The Missouri Department of Conservation recently purchased about eight acres that will connect Cape Girardeau's Twin Trees Park to Southeast Missouri State University's Kelso Wildlife Sanctuary; the purchase of the Juden Creek Natural History Area now links the three nature areas, making a continuous wildlife preservation site within Cape Girardeau's city limits.
Hundreds of volunteers hit the streets in the morning selling a special YELL for Newspapers edition and generating excitement and awareness about literacy; all 9,000 YELL newspapers were sold, raising close to $13,000 for the Southeast Missourian's Newspaper in Education Program and the United Way's literacy programs.
An all-church picnic is held by the members of the West Side Church of God beginning at noon at Capaha Park; each family brings a basket dinner, and drinks are furnished by the church; an evening vesper service also is held at the park.

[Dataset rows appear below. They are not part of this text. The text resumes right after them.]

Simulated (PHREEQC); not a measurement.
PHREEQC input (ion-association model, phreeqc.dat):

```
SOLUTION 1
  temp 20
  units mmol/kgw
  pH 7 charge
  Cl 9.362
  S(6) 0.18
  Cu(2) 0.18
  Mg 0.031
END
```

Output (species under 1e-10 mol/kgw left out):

Religion classes for Catholic children of St. Mary's Cathedral Parish attending public schools begin in the morning in the grade-school building; all Catholic parents who send their children to public schools are reminded they must obtain permission from the bishop of the diocese.
Missouri Gov. and Mrs. Forrest C. Donnell have been invited to be the honored guests at the SEMO District Fair, which will begin next Tuesday and close the following Sunday; the new city park has taken on a fair atmosphere in a big way, as tents are going up all over the grounds, and carpenters are at work on scores of concession stands.
Bringing an end to almost a decade in which enrollments have steadily risen, practically every community in Southeast Missouri has seen a decline in the number of pupils attending schools this fall, the drop ranging from just a few to up in the hundreds; no tangible reason has been advanced for the decline, but some believe the rise in industrial employment in the cities and in centers around munitions and other defense plants has taken many families away.
Sixteen workers in the car department at the Frisco shops are laid off in the afternoon for an indefinite period, and all the roundhouse workers are cut to five days a week and eight hours per day; the only reason given for the laying off of the men is to cut expenses.
The Frisco depot at Delta in the south end of the county is broken into some time in the evening, and a pouch containing registered mail and other valuables is stolen.